Singular Learning Theory: AI learns like ice melts – Zoltan's Blog
Singular Learning Theory: AI learns like ice melts | Zoltan’s Blog
Singular Learning Theory: AI learns like ice melts
February 26, 2026
Neural networks should not work.
Intuitively, neural networks with billions or trillions of parameters should not be able to generalize, they should catastrophically overfit the training data. But deep neural networks have demonstrated remarkable generalization abilities for a variety of tasks.
Why is that?
The cleanest mathematical story that explains it is called Singular Learning Theory. SLT might end up being a key mathematical tool for AI safety and interpretability in the future.
What is SLT and what problem is it solving? And what does it have to do with ice?
The problem
Neural networks cannot be analyzed with statistical tools that work well for classical models like linear regression or logistic regression. Why not? Like many of us, they have degeneracies. In classical models, the loss landscape has curvature everywhere, the Fisher information matrix is full rank. With less jargon: wiggle any parameters and your loss smoothly changes. You can try it yourself on this simple, two-parameter linear regression toy model.

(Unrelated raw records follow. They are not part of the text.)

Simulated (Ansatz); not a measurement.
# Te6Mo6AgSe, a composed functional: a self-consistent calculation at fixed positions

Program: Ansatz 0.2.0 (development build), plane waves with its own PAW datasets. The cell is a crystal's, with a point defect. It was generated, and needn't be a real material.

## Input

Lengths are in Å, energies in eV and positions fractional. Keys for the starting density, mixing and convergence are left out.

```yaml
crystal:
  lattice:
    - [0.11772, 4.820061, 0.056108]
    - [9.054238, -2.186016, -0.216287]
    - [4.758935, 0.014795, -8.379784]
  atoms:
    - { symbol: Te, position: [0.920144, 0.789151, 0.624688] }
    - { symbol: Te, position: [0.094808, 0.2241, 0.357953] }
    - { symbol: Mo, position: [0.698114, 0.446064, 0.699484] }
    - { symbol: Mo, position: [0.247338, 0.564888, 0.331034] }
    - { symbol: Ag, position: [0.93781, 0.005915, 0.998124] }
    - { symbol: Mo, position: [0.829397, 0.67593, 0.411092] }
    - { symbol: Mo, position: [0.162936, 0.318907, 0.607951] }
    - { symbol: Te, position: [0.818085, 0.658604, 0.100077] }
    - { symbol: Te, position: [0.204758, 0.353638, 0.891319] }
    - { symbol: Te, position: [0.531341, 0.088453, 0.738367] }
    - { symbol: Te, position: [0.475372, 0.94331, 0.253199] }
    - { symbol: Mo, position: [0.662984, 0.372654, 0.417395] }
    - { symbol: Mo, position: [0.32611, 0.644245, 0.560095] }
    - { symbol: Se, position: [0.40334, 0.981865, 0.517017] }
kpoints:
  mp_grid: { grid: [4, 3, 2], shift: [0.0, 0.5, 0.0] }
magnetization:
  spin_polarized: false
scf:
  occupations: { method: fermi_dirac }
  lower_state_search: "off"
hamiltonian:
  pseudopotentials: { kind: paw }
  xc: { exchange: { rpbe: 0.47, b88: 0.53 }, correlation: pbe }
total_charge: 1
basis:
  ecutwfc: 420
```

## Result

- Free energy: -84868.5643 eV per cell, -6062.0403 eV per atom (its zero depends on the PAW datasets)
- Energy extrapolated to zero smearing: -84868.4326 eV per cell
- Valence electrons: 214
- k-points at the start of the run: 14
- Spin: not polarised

Small changes in the parameters change the loss gradually on the surface of a smooth bowl. That’s not true for neural networks. Some neurons may have zero outgoing weights and the order of neurons within a layer doesn’t change the model. The loss might not respond to wiggles of all parameters. This makes the model singular.
In a classical model, all parameters are “effective” because they all affect the model’s function. The model’s complexity can be characterized by the number of these parameters, $d$. This number shows up in many places: Bayes free energy, BIC penalty, posterior entropy and so on. (Usually $d$ is divided by two. The factor of $1/2$ is a math artifact that falls out of the $d$-dimensional Gaussian. The conventional complexity metric is $d/2$.)
Neural networks are different: because of their degeneracies, the number of effective parameters is usually much lower than $d$. (Consequently, a typical neural network has a smaller effective complexity than $d/2$.) These degeneracies are the secret to why they actually generalize so well.
How so?
What is Singular Learning Theory?
SLT is a branch of statistics developed by Sumio Watanabe. It is the mathematical machinery that lets us analyze models whose parameter space is not one-to-one with the function they represent. Put differently, where the model is not a smooth bowl. Like a neural network.
The math, centered around algebraic geometry, is complicated, but the headline result, $\lambda$, is easy to understand. $\lambda$ denotes real log canonical threshold (RLCT), which replaces $d/2$ in singular models as a measure of complexity. The theory is compatible with regular models, so for these $\lambda = d/2$.
For any model, RLCT measures how much of the parameter space sits near minimum loss. If that makes no sense, you might find the hill-climbing metaphor of gradient descent useful here. Picture that you are sitting at some low loss point on the loss landscape and look around yourself. Can you wander around without starting a steep climb back up? Are you in a fjord or vale? RLCT measures this. In practice, $\hat{\lambda}$, the local version of RLCT is calculated, which measures the shape of the loss landscape around a specific point. It is also called local learning coefficient (LLC).
Put simply, low LLC around a point means you can walk around without much climbing, while high LLC means the loss will quickly increase as you leave the point in the parameter space.
Some natural basins with different shapes. Top : Black Canyon of the Gunnison, Colorado (CC BY-SA 4.0 Terry Foote). In this 2D loss-surface metaphor the model is brittle, small steps away from the local minimum force you up a steep cliff. Bottom : Death Valley, California (Public Domain, National Parks Gallery). An analogy for a degenerate, robust model where you can wiggle parameters without big changes in the loss.
How is LLC useful?
Here’s a surprising math fact: neural networks learn like ice melts1.
When water is frozen, the water molecules sit in a crystal structure and have a limited number of valid ways to be arranged. The number of possible microstates, that is, the entropy, is relatively low. As the temperature rises, two competing pressures of energy (favoring ordered arrangements) and entropy (favoring disorder) shift their relative importance and, above $0^\circ\text{C}$, energy loses the tug of war: a phase transition happens. The entropy surges, because there are more possible molecule arrangements when the ice crystals loosen.
In the beginning of neural network training, the parameters can be in many different configurations at similar loss. Entropy is high. As the training progresses and the model starts to fit the data,...